Monday 5 December 2016

Day 5: Sparks by Margaret Bulleyment

One of the many good things about writing is that you can get your characters to act on your behalf and get away with it.

When you step off the Park and Ride bus in the centre of Oxford, you can turn left and head down to the delights of the Bodleian Library, the Sheldonian Theatre, the Radcliffe Camera and the Oxford visitors expect to see, or you can turn right, (Oxford comma)  and come face to face with an ‘eatery’ ( I refuse to call it a restaurant) that has ‘Eat beautiful’ written all over it. For many years,  I have longed to paint an ‘ly’ on every single adjective while screaming, ‘It’s Oxford for God’s sake!’

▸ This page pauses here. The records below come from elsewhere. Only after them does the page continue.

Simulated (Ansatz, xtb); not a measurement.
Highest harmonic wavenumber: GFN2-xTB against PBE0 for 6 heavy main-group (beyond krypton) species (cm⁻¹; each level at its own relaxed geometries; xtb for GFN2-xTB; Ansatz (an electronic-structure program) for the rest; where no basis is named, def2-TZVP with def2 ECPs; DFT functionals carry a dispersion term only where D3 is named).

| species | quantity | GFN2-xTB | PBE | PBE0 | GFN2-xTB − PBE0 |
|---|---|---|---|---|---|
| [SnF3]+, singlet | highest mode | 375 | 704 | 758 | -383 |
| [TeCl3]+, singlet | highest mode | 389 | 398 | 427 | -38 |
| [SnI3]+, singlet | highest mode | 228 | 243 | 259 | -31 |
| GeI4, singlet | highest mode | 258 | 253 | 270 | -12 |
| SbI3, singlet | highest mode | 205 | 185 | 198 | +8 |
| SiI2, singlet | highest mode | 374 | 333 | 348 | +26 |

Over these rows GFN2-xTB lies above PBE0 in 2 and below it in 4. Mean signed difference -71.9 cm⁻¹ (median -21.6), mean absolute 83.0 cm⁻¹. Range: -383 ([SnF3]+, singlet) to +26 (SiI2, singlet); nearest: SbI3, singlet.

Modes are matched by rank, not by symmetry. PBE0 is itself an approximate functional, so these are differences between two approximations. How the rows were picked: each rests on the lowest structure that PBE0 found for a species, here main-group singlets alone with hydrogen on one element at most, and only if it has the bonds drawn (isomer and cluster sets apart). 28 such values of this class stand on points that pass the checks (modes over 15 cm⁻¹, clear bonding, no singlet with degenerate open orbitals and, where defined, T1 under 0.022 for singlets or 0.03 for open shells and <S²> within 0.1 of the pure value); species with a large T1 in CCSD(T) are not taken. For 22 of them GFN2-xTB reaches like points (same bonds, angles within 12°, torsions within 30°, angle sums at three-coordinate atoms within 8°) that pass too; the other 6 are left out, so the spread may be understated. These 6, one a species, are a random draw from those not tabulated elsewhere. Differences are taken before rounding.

I did march into the Bed’s shop in Banbury and accost the management, who could not understand why I was so incensed with their shop. ‘Were the prices too high ?’
Sparks is the result of just a few incidents like the ones above, which I am sure other word-lovers will recognise and I hope, endorse.

I usually write short stories and have had several published by small presses – Wyvern, Alfie Dog etc. This is my third story to be published by Bridge House. My stories tend to contain a lot of dialogue, which is probably why I also enjoy writing short plays. I have been short-listed in several competitions, and in the finals of writing and directing competitions, I have had a couple of plays performed professionally in small theatres.  Having your words come out of an actor’s mouth is very satisfying, especially as you hear the audience’s reaction.

My full-length children’s play Caribbean Calypso was published by Trinity College of Music and Drama in 2011, as runner up in their International Playwriting Competition, for a play for performance by primary-aged children. It is based on the Tiger and Anansi stories – although crucially, there are no tigers in the Caribbean. The play is now also listed on the TreePress play site.

My writing routine is to write when I can, but unless I book my writing into my diary just like everything else, other activities can all too easily, take over.

I write in my ‘playroom’ which is bedroom three, with my clavinova behind me and with cupboards of music and bulging bookcases, on either side. I face the window which looks out on our front garden and lots of village trees. A few hundred yards away, is the house where Iris Murdoch once lived. I used to greet her at the postbox every morning and  imagine her posting some great work, while I was sending my Barclaycard cheque.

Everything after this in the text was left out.